Then we round a corner past a tumbledown hog farm, and there’s the dog camp: a two-story wood-framed hunting lodge
with rows of gray-trimmed windows, and behind it on the foothills of a steep dark mountain loaded with lumber, two long buildings that resemble the original Bates Motel.

Big dog events tend to be held in places humans abandoned in the 1950s—out-of-the-way, downscale locations with no heat, no cellular reception, no TVs in the room, no Internet, no tiki bar or hot tubs or robes or room service.

But they all have the most unusual amenity of all: they allow dogs.

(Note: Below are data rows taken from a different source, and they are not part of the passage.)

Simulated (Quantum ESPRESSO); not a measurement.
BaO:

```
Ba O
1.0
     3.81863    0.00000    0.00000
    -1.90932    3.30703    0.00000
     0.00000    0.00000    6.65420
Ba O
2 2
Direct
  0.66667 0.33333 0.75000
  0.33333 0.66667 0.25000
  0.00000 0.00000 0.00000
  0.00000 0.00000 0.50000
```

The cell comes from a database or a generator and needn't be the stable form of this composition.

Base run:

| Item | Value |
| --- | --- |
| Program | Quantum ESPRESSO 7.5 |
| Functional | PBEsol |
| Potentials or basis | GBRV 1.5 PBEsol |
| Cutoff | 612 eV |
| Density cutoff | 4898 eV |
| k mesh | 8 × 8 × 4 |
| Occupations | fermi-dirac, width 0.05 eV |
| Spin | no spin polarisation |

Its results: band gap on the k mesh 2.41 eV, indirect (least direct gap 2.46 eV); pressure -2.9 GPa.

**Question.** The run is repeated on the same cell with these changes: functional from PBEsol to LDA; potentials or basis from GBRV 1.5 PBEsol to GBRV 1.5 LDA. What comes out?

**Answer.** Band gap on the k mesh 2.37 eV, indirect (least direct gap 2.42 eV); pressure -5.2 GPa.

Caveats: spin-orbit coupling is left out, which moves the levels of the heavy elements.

I pull into the parking lot crammed with ramshackle campers larded with bumper stickers like I Brake for Yorkies and Dog Is My Co-pilot, roll down the window to give Hola some air, and go into the lodge. It has a narrow hall and paeans to Graves Mountain’s storied past, which seems to involve a lot of very severe-looking tall men with beards and long guns.

There’s no line in front of the card table marked Reception, behind which sits an elderly woman wearing a tan Graves Mountain polo shirt and bright pink lipstick.

Right away there is a problem. A pennant tacked to the wall behind the women reads:

“Welcome Back—Volhard Instructor Training Camp”

See the problem?

“Instructor?!”

“Hello there,” says the woman. “What’s your name?”

After telling her, I say, “I’m a regular person.”

“Good for you.”

“I mean, I’m not an instructor. I just want to learn the Canine Good Citizen.”

“Don’t worry about it,” she says, handing me my plastic name tag and a silver bag of canine nutritional supplement. “You’re a serious dog trainer. That’s all that matters.”

“I’m not that serious.”

“Ha,” she says. “Ha, ha.”

Dinner is family style, at long tables, with the deep-fried dishes being passed around relentlessly and scooped onto plates in a way that reminds me of my elementary school cafeteria back in Birmingham, Michigan.

The scene also reminds me of Holly Winter’s observation: “My lackadaisical attitude toward my own diet had been in total contrast to the care I devoted to making sure that my animals received optimal nutrition.”